It's really happening: R. Kelly, R&B's self-professed Pied Piper, is having his day(s) in court, facing charges that he videotaped himself having sex with an underage female. Now that it's on, the trial itself has already proven to be as much of a cliffhanger as the six years that lead up to it.

The back story: In June 2002, the singer born Robert Sylvester Kelly was arrested at a rented Florida home and charged with 21 counts of child pornography. Seven of the charges were eventually dropped. Kelly swiftly denied ever having sex with a minor. The case dragged on: one time, because presiding judge Vincent M. Gaughan broke several bones while climbing a ladder; another time, because Kelly needed an appendectomy. Last December, the singer failed to make a scheduled court appearance after Utah authorities stopped his speeding tour bus. All the while, Kelly made millions with various projects — including 2005's acclaimed hip-hopera, Trapped in the Closet. There was much skepticism about whether Kelly, 41, would ever face trial. Even on Tuesday morning, amid opening arguments, there was nearly a mistrial after one of the case's lead detectives used the word "investigation" on the witness stand — violating a court order barring the term.

The most anticipated — or, depending on one's view, feared — aspect of the trial so far was the showing of the prosecution's most important piece of evidence: the videotape. Kelly's defense attorneys filed at least one motion as late as Tuesday morning to prevent the tape from being shown. That motion, however, was unsuccessful. Then, the judge issued an odd warning via his pro bono spokesman: sketch artists might open themselves to child pornography charges — and a revocation of their press credentials — for drawing depictions of the tape. (On Wednesday, Gaughan revoked the press credentials of an artist who depicted jurors in a sketch published in Tuesday's Chicago Tribune.)

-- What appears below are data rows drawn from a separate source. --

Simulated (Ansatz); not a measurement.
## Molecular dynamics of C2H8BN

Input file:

As planned, attorneys closed the blinds on the courtroom's large windows. Lights in the courtroom were dimmed. "All right, you ready?" Gaughan asked.

Jurors watched the video from a vast screen in the middle of the room. Reporters and spectators watched on a separate television. And, it appeared, Kelly watched from a flat-screen monitor connected to his defense attorney's table. In the video's opening scene, a man in red pants, a baggy white t-shirt and a diamond stud in his left ear — similar to Kelly's — sits in a wood-paneled room that resembles a space that detectives photographed in the home Kelly once owned in Chicago's Lincoln Park neighborhood. Then, the man sticks his penis into the female's mouth and offers dialogue that seems taken straight from a porn movie. Jurors who'd taken meticulous notes throughout the day suddenly stopped. One twentysomething white juror put a hand across one of his ears. One middle-aged black woman lowered her head, obviously disgusted. Kelly, meanwhile, leaned back in his chair, at some points hardly able to watch. In the seventh row, a group of not-so-prim young women sat with their hands stuffed into puffy jackets. One of the women sucked her teeth as the female in the video screamed, "Daddy, do me."

Despite the presence of the 27-minute video, this is hardly a slam-dunk case. For starters, prosecutors face the bizarre burden of establishing that the female in the video was, in fact, a minor. The alleged victim, now 23, has so far denied she is the female in the video. Court documents suggest she could testify on behalf of the defense. Meanwhile, prosecutors are expected to call to the stand several of her relatives, neighbors and friends to establish that she was, in fact, in the video and was a minor at the time. Prosecutors are also expected to call to the stand a woman who claims to have engaged in threesomes with Kelly and the female from the video. So far, Kelly's attorneys have presented a powerful argument by questioning the veracity of the tape — which was dubbed widely and sold in DVD form on street corners in major cities across the country. Defense attorneys have also challenged the competence of the case's detectives — questioning, for instance, why they didn't bother to interview Kelly immediately after the tape surfaced. In his opening arguments, defense attorney Sam Adam Jr., said of the tape: [This] "evidence is, at best, a copy of a copy of a copy — that went through an editing process. But, who did the editing? We don't know." Can prosecutors prove that Kelly is the man who made the tape, Adam asked. "I'm telling you, they can't," he said. Among other key questions: Why are prosecutors planning to call to testify a North Carolina doctor who apparently has never interviewed the alleged victim? And, just how did the tape wind up at the Chicago Sun-Times in 2002? If found guilty, Kelly could be sentenced to 15 years in prison.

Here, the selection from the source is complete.